When we developed our 12 Steps to Whole Foods Menu Planner, our testers spent about $100/week on their groceries, for a family of four. That’s affordable by any standard. Of course, buying things in bulk, learning high-nutrition staples to have on hand and finding the best prices for them, and choosing inexpensive legumes and grains as the crux of the diet, besides greens, vegetables, and fruits, will save you money.

That said, these stats may surprise you. Check out this comparison of organic foods to a typical non-organic shopping trip.

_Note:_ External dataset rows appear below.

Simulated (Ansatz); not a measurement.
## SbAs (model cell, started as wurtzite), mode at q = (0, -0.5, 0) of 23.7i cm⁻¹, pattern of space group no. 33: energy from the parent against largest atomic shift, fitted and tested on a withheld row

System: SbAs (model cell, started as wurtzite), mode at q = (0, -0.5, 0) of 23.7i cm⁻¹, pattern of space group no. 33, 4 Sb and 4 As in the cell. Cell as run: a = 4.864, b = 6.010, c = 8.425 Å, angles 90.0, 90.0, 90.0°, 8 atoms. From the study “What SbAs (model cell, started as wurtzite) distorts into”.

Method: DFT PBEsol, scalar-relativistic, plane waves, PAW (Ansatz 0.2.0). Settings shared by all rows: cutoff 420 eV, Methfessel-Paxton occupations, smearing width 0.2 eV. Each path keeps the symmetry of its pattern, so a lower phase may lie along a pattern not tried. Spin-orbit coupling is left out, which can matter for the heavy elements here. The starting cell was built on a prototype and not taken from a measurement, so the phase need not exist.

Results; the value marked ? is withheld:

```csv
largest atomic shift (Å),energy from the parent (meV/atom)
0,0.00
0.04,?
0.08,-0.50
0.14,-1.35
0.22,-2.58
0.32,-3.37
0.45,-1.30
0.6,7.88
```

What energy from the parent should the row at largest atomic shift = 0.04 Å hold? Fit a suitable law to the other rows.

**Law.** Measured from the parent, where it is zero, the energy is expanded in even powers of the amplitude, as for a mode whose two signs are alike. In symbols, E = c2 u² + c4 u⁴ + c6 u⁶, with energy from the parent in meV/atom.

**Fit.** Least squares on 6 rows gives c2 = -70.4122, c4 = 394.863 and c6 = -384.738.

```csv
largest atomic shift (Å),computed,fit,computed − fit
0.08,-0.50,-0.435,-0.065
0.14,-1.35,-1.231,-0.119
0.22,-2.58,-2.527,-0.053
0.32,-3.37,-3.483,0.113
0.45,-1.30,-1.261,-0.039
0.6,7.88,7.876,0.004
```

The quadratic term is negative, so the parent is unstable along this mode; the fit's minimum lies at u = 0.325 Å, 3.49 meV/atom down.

I have some tips for you to keep save money, because I am pretty ridiculously frugal myself:

  1. Though it would be ideal to eat 100% organic, that’s not practical for most of us with limited means. I buy things organic if they’re no more than double what the “conventional” cost would be. I’m not going to pay $1.29/lb. for organic watermelon when conventional is selling for $0.25/lb.. Do what you can and wash your conventional produce well with a good, organic fruit/vegetable soap like Shaklee Basic H. Or, the best option, use the Lotus Sanitizing System to completely remove pesticides and herbicides using ozonated water.
  2. If you start doing green smoothies (and I hope you do, if I haven’t made that clear yet!) you’re going to need a lot of greens and fruit. I save money by owning a large freezer. I buy fruit in season or even ask to pick it from owners of neglected fruit trees (apricot trees often go unpicked here in Utah), cut it up in chunks, and put it in Ziploc baggies to freeze and use all winter when fruit is expensive.
  3. At Costco, I buy bananas for $0.33/lb. (and freeze them in chunks if they start to go bad), as well as $10 bags of frozen mixed berries (that’s not cheap, but it makes the smoothie SO good). Keep an eye out for produce sales and good prices and shop there.
  4. Grow spinach, chard, beets, cabbage, and kale in your garden. You can’t freeze greens for use in salads, but you can definitely freeze them for use in smoothies when your garden is overflowing! Plant them in the fall and you’ll have an abundance in the very early spring.
  5. Put edible weeds—free in any empty field—in your green smoothie. Purslane has a very mild flavor and can be found vining across the groundalmost anywhere, and it has more iron than any cultivated plant. Leaves of lambsquarter are good, and toss a bit of morning glory in there, too! You can eat thistle if you wear gloves to pick and chop it (it makes my daughter’s throat tickle, though). Google edible weeds to learn more and see photos—and you can see me with some lambsquarter on the left-side bar of this site. Don’t eat weeds in sprayed yards or exhaust-choked roadways.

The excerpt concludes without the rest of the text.